Saturday, January 30, 2010

A Tale of Two Auctions

There were two quite interesting sovereign bond auctions last week.

The one that got the world's attention was the Greek bond sale, which started well on Monday, but quickly turned into a tragedy by mid-week. Everyone took her own lessons out of this mess, but I like most the FT overmarketed interpretation: I'll think twice before comparing and jumping to conclusions from bid-to-cover ratios in the future.
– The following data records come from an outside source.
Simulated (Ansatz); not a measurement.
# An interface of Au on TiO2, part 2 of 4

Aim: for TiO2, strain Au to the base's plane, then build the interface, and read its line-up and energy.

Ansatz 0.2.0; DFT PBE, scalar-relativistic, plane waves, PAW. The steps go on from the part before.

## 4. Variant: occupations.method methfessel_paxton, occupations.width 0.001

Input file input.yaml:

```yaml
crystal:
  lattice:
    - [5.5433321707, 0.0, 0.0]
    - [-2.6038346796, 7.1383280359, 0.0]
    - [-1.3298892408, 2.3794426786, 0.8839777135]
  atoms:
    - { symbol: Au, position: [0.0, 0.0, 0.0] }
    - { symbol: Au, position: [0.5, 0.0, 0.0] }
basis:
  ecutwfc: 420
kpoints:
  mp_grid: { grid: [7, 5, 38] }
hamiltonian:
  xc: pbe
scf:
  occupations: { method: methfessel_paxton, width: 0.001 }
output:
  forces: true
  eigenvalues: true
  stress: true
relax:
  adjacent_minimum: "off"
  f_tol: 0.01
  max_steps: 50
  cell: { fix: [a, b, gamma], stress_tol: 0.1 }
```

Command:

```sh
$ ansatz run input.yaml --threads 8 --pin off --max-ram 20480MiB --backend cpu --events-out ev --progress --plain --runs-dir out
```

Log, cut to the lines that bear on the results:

Around the same time, Turkey quietly did a 10-year bond, also with pretty good demand. Anecdotal evidence suggests that insurance and private pensions were the big buyers, with banks also in it for hedging mortgage risk. While these are the common buyers of long-term bonds in the US and other developed markets, given the relative shallowness of Turkish markets, I am not sure if that is indeed the case. If anything, the 11.24% yield, with the benchmark around 9%, means a rather flat yield curve. Moreover, it doesn't make much sense that the yield came out to be only 75bp above the ten year cross currency swaps. Something fishy is going on, but I haven't talked to my trader buddies yet, so I have no idea what it is...

1 comment:

Anonymous said...

Reality Check: Political Will & Policy
Since the early 1990’s Istanbul has had the potential to evolve into a financial centre, and the reason it has not done so, is because there isn’t the political will to acknowledge what needs to be done, and do it;

1) Dislocate political influence of elites

2) Reform the methodological mindset/paradigm of Turkish regulatory agencies

Such policy pronouncements to create a financial centre, lack any semblance of credibility, primarily because in the past, political merit alone has been the sole criteria for appointments to key positions in regulatory agencies and stock exchanges, and for example, the location of commodity exchanges. This is a culture where political bureacracy has an unacceptable role, which factor is an impediment to a credible financial, investment, and capital centre.

Failure to address these two issues are the primary underlying factors that have resulted in:

a) A dysfunctional regulatory environment which has driven away capital, job creation, and innovation.
b) The slow and immature growth & development of financial sector products and services, resulting in ‘naive’ and ‘shallow’ results.

Alternatively, until such time as
1) and 2) can be achieved, (and the ‘political will’ most certainly requires a firm hand to manage), one possible solution may be to explore options for ‘an offshore free trade zone’ to co-exist within the Turkish Capital & Investment Markets sector.

Otherwise the results will continue as they have since Tuncay Artuns passing nearly 20 years ago;
1) All significant capital and investment market decisions related to Turkish investors and assets will continue to be centred outside of Turkey.
2) The pace of meaningful innovation in Turkish financial services will continue to be stymied, and growth and development stagnate.
3) The inefficiencies of the present backward financial and capital market sector will continue to hinder the global competitive position of the Turkish economy in general.